How To Navigate The Data Location Minefield
Andrew Roughan, business development director at IO UK examines the difficulties of applying physical laws to the digital world
Location (n): A particular place or position
The idea of location used to be a simple concept in a physical world where we have clear-cut boundaries defined by physical co-ordinates. However, the emergence of the digital realm has meant that boundaries between cities, countries and continents have blurred. A document for a US company could be created in an office in London, but stored in a data centre in Germany – and it then becomes tricky to decipher exactly which laws that document has to comply with.
The recent Safe Harbor ruling for example states that the data of any European citizen cannot be kept in the US or fall under the remit of PRYSM. And by the end of this month both the EU and US will have to authorities will have to establish an alternative data-sharing agreement.
But what impact will this have on global businesses and the data centres that host their valuable data?
Collision course of the digital and physical worlds
New technologies and innovations mean that digital societies and geographical boundaries can no longer work together coherently. Trying to define the boundaries of digital content is becoming increasingly challenging and Safe Harbor rulings in 2015 highlight the complex nature of the digital data protection landscape.
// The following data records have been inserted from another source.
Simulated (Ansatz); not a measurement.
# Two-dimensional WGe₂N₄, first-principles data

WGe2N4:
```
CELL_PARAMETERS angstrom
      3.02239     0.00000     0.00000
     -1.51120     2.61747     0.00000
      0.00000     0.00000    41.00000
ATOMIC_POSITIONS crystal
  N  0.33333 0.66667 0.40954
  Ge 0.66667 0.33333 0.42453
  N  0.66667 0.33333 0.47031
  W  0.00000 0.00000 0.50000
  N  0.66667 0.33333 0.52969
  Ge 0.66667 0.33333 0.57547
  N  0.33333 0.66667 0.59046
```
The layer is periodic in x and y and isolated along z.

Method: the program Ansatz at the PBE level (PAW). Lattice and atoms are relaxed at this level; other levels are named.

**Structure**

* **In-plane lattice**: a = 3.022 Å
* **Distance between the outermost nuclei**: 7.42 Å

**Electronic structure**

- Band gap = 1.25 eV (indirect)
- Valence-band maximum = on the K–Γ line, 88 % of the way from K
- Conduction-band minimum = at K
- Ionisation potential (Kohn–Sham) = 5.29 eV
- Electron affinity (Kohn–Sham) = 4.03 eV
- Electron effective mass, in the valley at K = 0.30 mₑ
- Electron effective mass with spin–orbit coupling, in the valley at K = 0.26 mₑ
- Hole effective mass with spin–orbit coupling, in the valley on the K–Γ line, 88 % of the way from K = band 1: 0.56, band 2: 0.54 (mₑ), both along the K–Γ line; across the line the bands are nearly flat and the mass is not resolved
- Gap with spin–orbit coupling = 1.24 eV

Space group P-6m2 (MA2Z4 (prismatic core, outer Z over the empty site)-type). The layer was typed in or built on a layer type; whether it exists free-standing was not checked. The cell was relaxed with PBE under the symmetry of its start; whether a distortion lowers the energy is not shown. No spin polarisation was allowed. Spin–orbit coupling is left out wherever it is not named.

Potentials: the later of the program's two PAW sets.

Businesses and service providers are now assessing how this affects their offerings, with many adding clauses into existing contracts in order to work around the ruling. However, this approach is merely a temporary band-aid for an issue that needs to be addressed from the roots – current laws just cannot effectively manage our digital world. It’s no longer possible to manage the digital world regionally – it needs a global view.
Drawing the lines of the digital battleground
Virtualisation is the foundation of every cloud, and as businesses increasingly move towards storing data in public and private clouds pinpointing the exact location of where this data is stored becomes tricky. And trying to shoehorn virtualisation into physical characteristics seems counter-productive.
Post-Snowden and Safe Harbor, data sovereignty and the role and location of data centres have been pushed to the top of the agenda. US companies have moved to globalise their data centre footprints, so they could keep their customers’ data in regional data centres, rather than consolidated in the US.
Microsoft was quick to announce it would be opening a German data centre in conjunction with Deutsch Telekom shortly after the Safe Harbor ruling – a move to further distance itself and its European customers’ data being associated with an American tech giant governed by PRYSM.
But a global data centre footprint is only part of the solution to complex data sovereignty and custody challenges. Businesses of all sizes can now operate on a global level – from huge conglomerates like Amazon to small “Etsy-like” retailers – which means everyone needs to concern themselves with the location of their customer data and which laws it needs to abide by.
Safe Harbor has catapulted data location, the laws, and the ethics surrounding them into the mainstream. And until governments and businesses look at these issues at a global level versus a regional level the complexity of this minefield is only going to worsen. In the meantime businesses and organisations will need to thoroughly assess the location of their European customers’ data and move its physical location out of the US. Data centres with a global footprint and premises located in various countries will help businesses ensure their data is compliant with that geographies data laws – but this is only a patch for a global issue that digital world cannot simply be governed by physical laws.